The incident made Castro wary of the U.S. and led him to believe another invasion would occur. According to biographer Richard Reeves, Kennedy primarily focused on the political repercussions of the plan rather than the military considerations. When the invasion failed, he was convinced the plan was a setup to make him look bad. But he took responsibility for the failure, saying, "... We got a big kick in the leg and we deserved it. But maybe we'll learn something from it."

In late 1961 the White House formed the "Special Group (Augmented)", headed by Robert Kennedy and including Edward Lansdale and Defense Secretary Robert McNamara. The group's objective which was to overthrow Castro via espionage, sabotage, and other covert tactics, was never pursued.
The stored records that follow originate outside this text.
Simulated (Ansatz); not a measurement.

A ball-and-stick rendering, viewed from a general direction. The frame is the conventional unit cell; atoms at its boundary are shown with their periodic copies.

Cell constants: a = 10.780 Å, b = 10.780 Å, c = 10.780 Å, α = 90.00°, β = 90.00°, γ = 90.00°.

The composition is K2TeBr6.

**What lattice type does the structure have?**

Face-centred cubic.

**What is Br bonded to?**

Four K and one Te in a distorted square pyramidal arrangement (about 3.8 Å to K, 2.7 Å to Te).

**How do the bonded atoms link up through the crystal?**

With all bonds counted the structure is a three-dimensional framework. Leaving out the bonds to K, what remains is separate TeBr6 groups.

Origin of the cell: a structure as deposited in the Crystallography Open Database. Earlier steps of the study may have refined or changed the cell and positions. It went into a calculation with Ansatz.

Kennedy later told Hugh Sidey of Time Magazine:

"Someday, write a book about all this. I want to know how all this could have happened. There were 50 or so of us, presumably the most experienced and smartest people we could get, to plan such an operation. Most of us thought it would work. I know there are some men now saying they were opposed from the start. I wasn't aware of any great opposition. Even [Senator] Bill Fulbright [who later claimed to have heatedly protested the invasion plans] was not so outspoken as he claimed. After the last briefing which he attended, he took me aside and told me he could see there was a lot more to this plan than he had realized. But five minutes after it began to fall in, we all looked at each other and asked, 'How could we have been so stupid?' When we saw the wide range of the failures we asked ourselves why it had not been apparent to somebody from the start. I guess you get walled off from reality when you want something to succeed too much. Remember, Sidey, write that book and explain it to all of us."